Why, when you only come once a year, do you have to encounter such a cry for divine vengeance? Why must you be reminded that your life is tenuous, and gulp, temporary? Every year I worry that someone will look at these words, slam the book shut, and walk out. At first glance, who could argue?
Please turn to Page 282 so we can look at the disturbing text together. It begins with God as supreme Judge of all we have done in the last year. Our deeds are being measured and recorded by the magistrate who will determine our fate for the coming year.
When we turn the page, we come to the most terrifying part of the poem: “Who shall live and who shall die in the coming year? Who by fire and why by water, who by sword and who by wild beasts? Who shall rest and who shall wander? Who shall be at peace and who disturbed?” To deepen the meaning, we only have to remember that it was Lynn Kraiden, z’l, who read it last year.
What makes us tremble is that we are not watching a play where we are distanced from the text by other characters speaking their lines. We are called to be part of the drama and to claim the words as ours. We remember whom we have lost this year. When we say the words together, each of us wonders, “Who in this room won’t be here next year? In which book will my name be sealed?” and wonder who will not be with us by next year.
The story of the prayer’s origin is horrific; it’s comforting to know that it is not true. It tells of Rabbi Amnon of Mainz in the 13th Century being approached by a local bishop, who asks him to convert. Amnon puts the bishop off, saying he has to think about it and will return in three days with his answer.
Immediately, however, he is seized with guilt for his hesitation. That he would even consider conversion shocks him, and he refuses to appear in three days. The bishop sends soldiers to bring Amnon to the castle by force. When asked why he didn’t appear, he explained that he so regretted even promising to return with an answer. His agreement to return is a good enough reason for punishment.
He wants his tongue cut out because it was the offending organ. The bishop disagrees and says that it is his legs that should be removed, because they didn’t bring him back as he had promised. Off with his fingers and toes!
The soldiers return what is left of him on a knight’s shield back to his home in the Jewish quarter. When it is Rosh Hashanah, Amnon asks to be taken to the synagogue. He is placed, along with his amputated parts, next to the prayer leader, and stops him just before the visionary blessing of God’s holiness. With that, he recites the Un’tane Tokef, a prayer never heard before. As he concludes, he disappears, somehow into heaven.
Three days later, Amnon appears in a dream to a “Rabbi Kalonymous, ben Mushullam, ben Kalanymous, ben Moshe, ben Kalonymous.” He recites the prayer so that the rabbi can learn it and teach it everywhere, and tell the story of its origin. What a strange story to introduce on Rosh Hashanah, the day that celebrates with sweetness the birth of the world. In fact, the gruesome legend was a minor part of the service until the 1950’s, when after the Holocaust, rabbis found special resonance in it.

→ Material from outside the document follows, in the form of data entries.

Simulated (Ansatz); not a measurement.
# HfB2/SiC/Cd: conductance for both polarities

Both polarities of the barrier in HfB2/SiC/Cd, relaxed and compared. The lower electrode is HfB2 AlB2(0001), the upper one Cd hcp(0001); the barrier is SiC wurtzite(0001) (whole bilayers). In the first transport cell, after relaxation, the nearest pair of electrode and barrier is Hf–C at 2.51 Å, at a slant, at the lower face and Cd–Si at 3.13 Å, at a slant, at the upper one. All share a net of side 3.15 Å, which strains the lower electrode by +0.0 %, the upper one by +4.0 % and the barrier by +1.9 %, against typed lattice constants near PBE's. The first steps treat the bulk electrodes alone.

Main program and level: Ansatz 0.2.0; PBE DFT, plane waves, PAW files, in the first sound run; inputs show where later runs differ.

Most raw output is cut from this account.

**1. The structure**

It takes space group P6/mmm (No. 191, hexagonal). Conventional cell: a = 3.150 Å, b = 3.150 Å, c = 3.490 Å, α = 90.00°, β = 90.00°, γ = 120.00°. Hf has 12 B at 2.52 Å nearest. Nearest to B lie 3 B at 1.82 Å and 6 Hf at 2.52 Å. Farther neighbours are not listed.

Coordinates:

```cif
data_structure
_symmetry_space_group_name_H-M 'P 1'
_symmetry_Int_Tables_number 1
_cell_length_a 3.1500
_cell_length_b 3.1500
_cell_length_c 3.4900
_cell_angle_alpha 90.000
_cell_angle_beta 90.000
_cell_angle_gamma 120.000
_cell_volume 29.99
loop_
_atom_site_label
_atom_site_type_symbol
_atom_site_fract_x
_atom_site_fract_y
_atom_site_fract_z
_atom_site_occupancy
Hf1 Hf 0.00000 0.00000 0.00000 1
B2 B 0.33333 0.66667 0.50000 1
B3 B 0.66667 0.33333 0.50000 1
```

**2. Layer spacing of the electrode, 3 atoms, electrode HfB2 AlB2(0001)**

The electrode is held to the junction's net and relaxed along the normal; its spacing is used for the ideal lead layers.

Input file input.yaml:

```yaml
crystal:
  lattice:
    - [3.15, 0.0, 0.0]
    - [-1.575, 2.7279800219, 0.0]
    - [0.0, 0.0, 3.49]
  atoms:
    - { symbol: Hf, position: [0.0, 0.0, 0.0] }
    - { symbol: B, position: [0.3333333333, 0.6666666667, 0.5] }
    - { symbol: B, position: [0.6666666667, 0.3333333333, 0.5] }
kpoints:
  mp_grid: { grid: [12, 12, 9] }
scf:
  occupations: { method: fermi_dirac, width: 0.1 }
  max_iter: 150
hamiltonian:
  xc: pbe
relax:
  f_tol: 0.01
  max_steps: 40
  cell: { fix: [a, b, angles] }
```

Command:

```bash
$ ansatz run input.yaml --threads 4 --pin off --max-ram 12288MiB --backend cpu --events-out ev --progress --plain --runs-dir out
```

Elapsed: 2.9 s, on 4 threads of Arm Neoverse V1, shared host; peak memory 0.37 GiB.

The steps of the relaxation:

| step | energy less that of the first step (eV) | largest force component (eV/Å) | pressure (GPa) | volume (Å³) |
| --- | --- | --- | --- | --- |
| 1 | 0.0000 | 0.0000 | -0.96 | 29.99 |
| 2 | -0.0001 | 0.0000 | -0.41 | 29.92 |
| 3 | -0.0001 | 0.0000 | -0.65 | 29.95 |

Nevertheless, the prayer’s central teaching of the Un’tane Tokef is eternal for everyone who has ever lived: We are going to die and we don’t know when. Indeed, it is the message of the High Holidays and this prayer paradoxically will help us to live with mortality. Unetaneh tokef k’dushat h’yom! “Let us acknowledge the power of this day’s holiness.” It will teach us how self-knowledge, humility, and a shrinking of ego take the power away from death. We need no longer fear it.
When we enter deeply into this moment and realize how amazing it is that we are here at all and that we live as long as we do, we transcend the fear. If we were a life form that lived only one day but had human awareness, imagine the wonder of our brief life. We would witness our senses as astonishing miracle, our consciousness as God-like, and the world as paradise. Dayenu, no matter what happens today, it’s a miracle that I’m here to witness.
Perhaps it is because we sleep through so much of our lives that we fear death. When we wake up momentarily, maybe during the High Holidays, and we realize how much we have ignored, we wonder if we have ever lived. Furthermore, when we do pay close attention to our lives, we wince where we’ve missed the mark. By the time we read the litany of ghastly deaths, we’re in despair. What can we do?
The prayer provides the antidote: “u’teshuvah, u’tefillah, u’tzedakah–prayer, repentence, and charity–can avert the severe decree.” Why these three? It could have been other holy threesomes, such as study, love, and peace. If we really want to avert the severe decree, maybe we should look at whether we live a healthy life of good food, exercise, and rest. Yet it is Amnon’s three that will take away the fear of death by giving us a taste of it by making us smaller.
Teshuvah, the first of the three cures that the mythical Amnon chose, means to return to a life with God. It also means to turn within oneself and do a fearless inventory, judge your actions, and ask forgiveness if necessary. That includes yourself.
Believing that we can change is more than an act of faith, it’s a creative act. When you want to come up with a new idea, you sit with it and turn within. It’s the same with teshuvah. We admit our undesirable behavior. We are ashamed and humbled. We’re not as good as we thought. However we can ask forgiveness and make retribution, we do.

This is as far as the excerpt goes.